4 tips for integrating ESG into LDI
Following our recent blog on ESG considerations in buy and maintain credit, we look at how to bring ESG more effectively into LDI mandates.
At LGIM, we’re celebrating 20 years of implementing LDI mandates for our clients, and reflecting on what has changed over this time.
While the integration of ESG criteria has always been a core pillar of our investment beliefs, we have nonetheless formalised and enhanced this over the years to reflect the evolving landscape. Indeed, it turns out that our blog just one year ago on this subject is in fact already out of date.
Here, we share four principal ways we believe pension schemes and other users of LDI or broader derivative mandates could explore in seeking to integrate ESG considerations today.
1) Embed ESG into counterparty review
We believe that incorporating ESG factors into creditworthiness assessments is a logical step, not only from a governance perspective but also when considering the potential ESG risks of the companies to which a financial institution provides financing.
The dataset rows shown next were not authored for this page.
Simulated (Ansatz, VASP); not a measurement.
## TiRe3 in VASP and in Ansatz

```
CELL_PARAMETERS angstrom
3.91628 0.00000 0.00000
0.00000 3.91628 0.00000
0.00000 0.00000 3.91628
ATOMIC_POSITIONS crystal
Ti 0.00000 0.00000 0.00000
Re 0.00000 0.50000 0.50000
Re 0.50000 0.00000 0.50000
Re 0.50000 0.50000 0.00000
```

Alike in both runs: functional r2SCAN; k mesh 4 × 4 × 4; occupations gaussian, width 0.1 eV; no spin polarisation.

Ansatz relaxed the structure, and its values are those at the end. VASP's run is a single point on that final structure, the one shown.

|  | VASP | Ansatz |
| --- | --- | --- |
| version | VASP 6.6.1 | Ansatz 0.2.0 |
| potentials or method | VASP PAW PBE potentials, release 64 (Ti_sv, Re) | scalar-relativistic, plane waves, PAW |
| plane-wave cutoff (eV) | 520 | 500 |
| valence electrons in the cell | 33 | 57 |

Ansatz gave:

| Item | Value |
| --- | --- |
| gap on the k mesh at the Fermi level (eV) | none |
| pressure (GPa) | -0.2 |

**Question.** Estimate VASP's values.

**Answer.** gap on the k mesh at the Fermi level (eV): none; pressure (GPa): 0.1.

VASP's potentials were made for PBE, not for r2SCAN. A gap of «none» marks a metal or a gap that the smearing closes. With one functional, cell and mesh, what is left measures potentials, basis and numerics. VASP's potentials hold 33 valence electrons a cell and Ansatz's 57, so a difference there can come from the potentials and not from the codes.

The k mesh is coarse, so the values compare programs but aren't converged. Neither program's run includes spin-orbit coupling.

2) Engage with counterparties to drive positive change
In our view, this is particularly pertinent for those who have the scale to use their influence to engage with counterparties, not just to understand their ESG position but also to encourage them to improve it. It’s even stronger when the full business stands united, from the view of dedicated ESG teams and analysts to portfolio managers and traders. At LGIM, in 2020 our Investment Stewardship team engaged with 17 of our counterparties – around half our full counterparty panel – on a variety of topics. We believe that the financial sector has a pivotal part to play in the transition to net-zero carbon emissions in line with the Paris Agreement goals, and our Climate Impact Pledge reflects our deeper and broader engagement on climate, holding around 1,000 companies to our high standards.